The molar heat capacity (C$$_p$$) of CD$$_2$$O is 10 cals at 1000 K. The change of entropy associated with cooling of 32 g of CD$$_2$$O vapour from 1000 K to 100 K at constant pressure will be: (D = deuterium, atomic mass = 2u)

The molar heat capacity at constant pressure, $$ C_p $$, for CD$$_2$$O is given as 10 cal/(mol·K) at 1000 K. We need to find the change in entropy ($$\Delta S$$) when cooling 32 g of CD$$_2$$O vapor from 1000 K to 100 K at constant pressure.

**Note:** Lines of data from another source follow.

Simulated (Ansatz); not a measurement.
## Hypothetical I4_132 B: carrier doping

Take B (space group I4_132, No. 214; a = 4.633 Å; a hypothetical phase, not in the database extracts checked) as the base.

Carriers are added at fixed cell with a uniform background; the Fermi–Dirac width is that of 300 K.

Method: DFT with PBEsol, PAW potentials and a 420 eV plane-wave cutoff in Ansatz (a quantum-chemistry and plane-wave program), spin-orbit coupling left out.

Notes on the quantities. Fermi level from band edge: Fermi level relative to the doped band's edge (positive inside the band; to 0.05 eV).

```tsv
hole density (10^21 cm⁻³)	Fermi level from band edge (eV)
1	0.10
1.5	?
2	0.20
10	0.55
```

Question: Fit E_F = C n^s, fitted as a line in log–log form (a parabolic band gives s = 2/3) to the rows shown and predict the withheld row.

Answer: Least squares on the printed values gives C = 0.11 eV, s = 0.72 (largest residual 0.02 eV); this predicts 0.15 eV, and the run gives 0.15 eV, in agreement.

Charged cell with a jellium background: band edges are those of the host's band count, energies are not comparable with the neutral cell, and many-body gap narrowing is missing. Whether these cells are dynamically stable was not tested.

The entropy change at constant pressure is given by the integral $$\Delta S = \int \frac{dQ_{\text{rev}}}{T}$$. For a reversible process at constant pressure, $$dQ_{\text{rev}} = n C_p dT$$, where $$n$$ is the number of moles and $$C_p$$ is the molar heat capacity. Thus, $$\Delta S = \int_{T_1}^{T_2} \frac{n C_p}{T} dT$$.

Since $$C_p$$ is provided as 10 cal/(mol·K) at 1000 K and no temperature dependence is specified, we assume $$C_p$$ is constant over the temperature range from 100 K to 1000 K. Therefore, the equation simplifies to $$\Delta S = n C_p \int_{T_1}^{T_2} \frac{dT}{T} = n C_p \ln\left(\frac{T_2}{T_1}\right)$$.

Here, the initial temperature $$T_1 = 1000$$ K and the final temperature $$T_2 = 100$$ K, so $$\frac{T_2}{T_1} = \frac{100}{1000} = 0.1$$. The natural logarithm of 0.1 is $$\ln(0.1) = \ln\left(\frac{1}{10}\right) = -\ln(10)$$. Using $$\ln(10) \approx 2.302585$$, we get $$\ln(0.1) \approx -2.302585$$.

Now, we need the number of moles $$n$$. The molar mass of CD$$_2$$O is calculated as follows: carbon (C) has atomic mass 12 u, deuterium (D) has atomic mass 2 u (given), and oxygen (O) has atomic mass 16 u. So, molar mass = 12 + 2 \times 2 + 16 = 12 + 4 + 16 = 32 g/mol.

The mass given is 32 g, so $$n = \frac{\text{mass}}{\text{molar mass}} = \frac{32}{32} = 1$$ mole.

Substituting the values: $$n = 1$$ mol, $$C_p = 10$$ cal/(mol·K), and $$\ln\left(\frac{T_2}{T_1}\right) = -2.302585$$, we get:

$$\Delta S = 1 \times 10 \times (-2.302585) = 10 \times (-2.302585) = -23.02585$$ cal/K.

Rounding to two decimal places, $$\Delta S \approx -23.03$$ cal K$$^{-1}$$ (or cal deg$$^{-1}$$).

The negative sign indicates a decrease in entropy due to cooling. Comparing with the options:

• A. 23.03 cal deg$$^{-1}$$
• B. $$-23.03$$ cal deg$$^{-1}$$
• C. 2.303 cal deg$$^{-1}$$
• D. $$-2.303$$ cal deg$$^{-1}$$

Option B matches the calculated $$\Delta S$$. Hence, the correct answer is Option B.